Claire “Clairo” Cottrill became a successful musician before she knew what she wanted to sound like, an internet-fuelled head-start that opened many doors and won her a record deal, but also put her in some places where she didn’t quite fit. She became a key figure in the female-led “bedroom pop” sound, a lo-fi genre that has exploded meekly in recent years thanks to this Massachusetts 22-year-old as well as Girl in Red, Beabadoobee, Dodie and mxmtoon. That was mostly thanks to her song Pretty Girl, a piece of plastic lounge pop from 2017 whose amateurish bedroom-filmed clip has now been watched over 75 million times.
On her Soundcloud page you can still find home-recorded originals from eight years ago, all very cute but none suggesting that she would go on to support Dua Lipa and Khalid around the arenas. She provided guest vocals on dance tracks by Danny L Harle, Charli XCX and Mura Masa, her understated voice feeling better suited to home listening than the dancefloor. On her excellent debut album, Immunity, in 2019, she mixed indie rock guitars and polished electronic sounds, but still sounded like someone standing way to the left of a mainstream pop star.

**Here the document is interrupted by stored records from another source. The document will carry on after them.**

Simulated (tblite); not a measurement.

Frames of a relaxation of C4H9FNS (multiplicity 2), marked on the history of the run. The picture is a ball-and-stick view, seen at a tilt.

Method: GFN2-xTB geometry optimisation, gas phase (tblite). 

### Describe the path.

This follow-up feels like the point where she steps confidently into a space that completely suits her. Its sound palette will surprise existing fans: chamber pop strings, muted brass, piano and acoustic guitar. Bambi sets the unhurried tone, with the instruments meandering around each other and Clairo taking a leisurely run-up towards singing her first words.
Sling has been produced with Jack Antonoff, who has helped to give a similarly folksy, Laurel Canyon feel to recent music by bigger names Lana Del Rey, Taylor Swift and Lorde. The latter sings backing vocals on the dusty country-folk of Reaper and the lead single Blouse, just as Clairo sang on Lorde’s new single Solar Power. There’s a feel of casual collaboration, of great musicians gathered in one room rather than multi-tracked 21st Century pop production.
It’s all highly beautiful, with small touches gradually revealing themselves, such as the curving guitar line that arrives towards the end of Zinnias, and the piano chords that suddenly lift the pace of the pastoral instrumental Joanie. Most impressively, it sounds like it has no intention of being performed in those arenas. She sounds mature and ambitious, but also like she’s back in that bedroom, holding her songs up to your ear with the lightest touch.